I have this borderline obsessive compulsive disorder of doing the right things at the right time. There has to be planning at all stages, if anything is awry or out of line it’s a bit ticking off. In these times, it is really not that acceptable to be so rigid with rules. It’s alright to […]

Spontaneity is the spice of life

I have this borderline obsessive compulsive disorder of doing the right things at the right time. There has to be planning at all stages, if anything is awry or out of line it’s a bit ticking off. In these times, it is really not that acceptable to be so rigid with rules. It’s alright to live by the rules on a general basis but many times, a little bit of spontaneity makes things spicier. It’s ok to jump the rules sometimes and think or act out of the box. In many cases, pretty much opposite of your usual nature, would be termed as spontaneous.
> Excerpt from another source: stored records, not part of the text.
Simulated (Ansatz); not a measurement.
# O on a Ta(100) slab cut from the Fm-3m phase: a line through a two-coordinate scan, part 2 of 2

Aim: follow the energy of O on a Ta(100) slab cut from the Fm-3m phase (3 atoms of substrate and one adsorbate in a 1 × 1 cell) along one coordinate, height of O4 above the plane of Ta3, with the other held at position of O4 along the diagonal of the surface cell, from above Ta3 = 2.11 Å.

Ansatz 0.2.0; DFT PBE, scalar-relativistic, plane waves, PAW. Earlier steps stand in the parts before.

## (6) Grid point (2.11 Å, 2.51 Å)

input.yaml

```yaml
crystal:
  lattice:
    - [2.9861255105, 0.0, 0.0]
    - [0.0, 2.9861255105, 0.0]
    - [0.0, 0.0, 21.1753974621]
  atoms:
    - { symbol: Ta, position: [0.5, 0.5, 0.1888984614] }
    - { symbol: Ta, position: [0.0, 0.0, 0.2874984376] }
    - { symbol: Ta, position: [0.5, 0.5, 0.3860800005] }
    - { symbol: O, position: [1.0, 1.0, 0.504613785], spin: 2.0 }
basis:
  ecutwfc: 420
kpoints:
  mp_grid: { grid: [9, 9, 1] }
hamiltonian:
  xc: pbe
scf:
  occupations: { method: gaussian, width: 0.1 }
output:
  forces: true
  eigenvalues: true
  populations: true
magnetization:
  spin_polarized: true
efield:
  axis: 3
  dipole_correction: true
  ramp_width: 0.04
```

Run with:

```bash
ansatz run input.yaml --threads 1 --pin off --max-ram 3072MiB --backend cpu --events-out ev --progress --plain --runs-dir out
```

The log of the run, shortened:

I recall a certain incident which took place a couple of weeks ago at a dinner invite by a recently opened top end hotel chain who were introducing their premises to a select crowd. I was invited to this do for an evening filled with new people, a wide spread tasting menu and wine. I had taken a friend along, it was a usual Friday night, I had thought to myself, nothing wrong in checking out the newbie’s and see what’s in store at these happening new places. It was not disappointing at all; we soon mingled our way around and a surprise in store with a big screen airing the 2011 Cricket World Cup.

Sports, alcohol and exhilaration are such a combination that it did not take too long to get the adrenaline pumping and the energy to intensify. Hungry as hell, we soon realized we needed to get our hands on the spread laid out before us. I made a beeline for the live pasta counter, picked out a host of ingredients and asked the chef to whip up a delicious penne with pink sauce (the combination of spicy marinara with béchamel looked too hard to resist, as usual I wanted the best of both worlds), well here comes the dampener to my order, no Penne! They had Spiral, Farfelle and Tagliatelle, but no Penne. I think the chef sensed my discomfort and immediately offered to scoot off to the kitchen and get me a bowl. I did not refuse.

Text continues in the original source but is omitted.